Security experts expressed strong concerns about the provisions in the anti-piracy bill that would prevent Internet users from accessing certain Websites.
The Stop Online Piracy Act was introduced last month by Rep. Lamar Smith, R-Texas, the chairman of the House Judiciary committee. The House Judiciary hearing on Nov. 16 invited various industry giants, including the Motion Picture Association of America (MPAA), Pfizer and Google, to weigh in on the bill. Smith has said he intends to mark up the bill by the end of the year, after which the bill will go to the full House of Representatives for a floor vote.
SOPA’s sweeping provisions would allow the government and copyright holders to punish Web companies for hosting unauthorized copyrighted content, such as movies, songs and software. The bill is the House counterpart to the Preventing Real Online Threats to Economic Creativity and Theft of Intellectual Property (Protect-IP) Act that was passed by the Senate earlier this year and is aimed toward stopping online piracy. Sen. Ron Wyden, D-Ore., placed a hold on the bill in May over concerns about its potential to “muzzle speech and stifle innovation and economic growth.”
SOPA’s backers argue that new legislation is necessary to combat rogue foreign Websites that violate United States copyright laws, and SOPA provides the mechanism for shutting down those sites that operate outside the U.S. legal system.
Giving copyright holders the legal means to isolate and shut down Websites or online services found hosting illegal content would be a strong anti-piracy tool, advocates claim. Critics argue that SOPA’s definitions of what constitutes a “rogue Website” and the proposed remedies are too broad and too vague.
If passed, SOPA would also allow the United States government to order companies to cut off revenue to the site, force search engines to suppress all mention of the site in search results and blacklist the site containing infringing material using Domain Name System (DNS) filtering techniques similar to those used by totalitarian regimes abroad, such as China and Iran.

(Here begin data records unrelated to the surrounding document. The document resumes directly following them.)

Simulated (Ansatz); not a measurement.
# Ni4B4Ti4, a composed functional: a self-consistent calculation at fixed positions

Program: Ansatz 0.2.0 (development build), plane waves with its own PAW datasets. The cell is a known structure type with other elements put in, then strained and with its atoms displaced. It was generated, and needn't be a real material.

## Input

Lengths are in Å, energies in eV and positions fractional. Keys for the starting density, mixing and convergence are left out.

Authoritarian governments “resent the openness and democratic nature of the Internet,” and want to regulate it, said Edward Black, president and CEO of the Computer and Communications Industry Association. “The United States cannot resist the regulation and repression elsewhere if we yield to pressure to do the same here,” Black said.
“There’s a bill that would require [Internet service providers] to remove URLs from the Web, which is also known as censorship last time I checked,” Eric Schmidt, executive chairman of Google, said during a visit to the Massachusetts Institute of Technology on Nov. 16.
Anti-Piracy Bill at Odds With Federal Enforcement Efforts
Security and technology experts are concerned about the DNS filtering proposed in SOPA and, to some extent, in Protect IP. “There is hardly any part of the United States economy today that does not depend upon the smooth operation of the Internet, which in turn relies upon the integrity of [DNS],” wrote Andrew Lee, CEO of ESET, in a letter to Congress. DNS filtering as outlined in SOPA “would seriously undermine that integrity,” according to Lee.
Lee also noted that the DNS provisions appear “to be at odds with the sterling efforts” of U.S. law enforcement. Just last week, the FBI arrested a group of cyber-criminals who had been using the DNSchanger Trojan to “subvert DNS for illegal purposes” and diverting users to sites other than where they were trying to go, wrote Steve Cobb, a security evangelist for ESET.
“How disappointing then to get an email later the same day, also about DNS changing, but this time the DNS changer is the U.S. government itself,” Cobb wrote. It seems “unwise to give private companies the ability to go ahead and change DNS armed only with court orders” while the FBI works hard to stop the bad guys from making millions by “subverting DNS,” he said.
Cobb also warned that DNS filtering is “fundamentally incompatible” with Domain Name System Security Extensions (DNSSEC), a new security technology that is slowly gaining adoption to make it harder to abuse the DNS system.
The bill in its current form doesn’t effectively differentiate between actual pirates and mainstream sites where users may post content, such as Twitter, Tumblr, Google and Facebook. SOPA needs to be amended to define rogues as those “primarily dedicated to infringing activities,” rather than sites that are used by pirates to facilitate their activities, according to Ryan Radia, associate director of technology studies at nonprofit think tank Competitive Enterprise Institute.
If the site gets shut down by the ISP or have it relationships with the advertising networks and payment processors severed, the site owner can petition the courts to have the injunction lifted.
Radia recommends an amendment that would force copyright holders to shoulder the costs incurred by defendants in case the order was improperly issued. At the moment, there are no penalties against the copyright holder for being wrong.
Without these changes, the bill in its current form “would cast a cloud of legal uncertainty over America’s innovative, startup-driven Internet economy,” Radia said.
“Trying to stop piracy by adding new tools to disable access to the piracy channels is a futile strategy for most software vendors,” said Vic DeMarines, vice president of product strategy at V.i. Labs, an anti-piracy software vendor that helps enterprises track unlicensed software being used within the organization.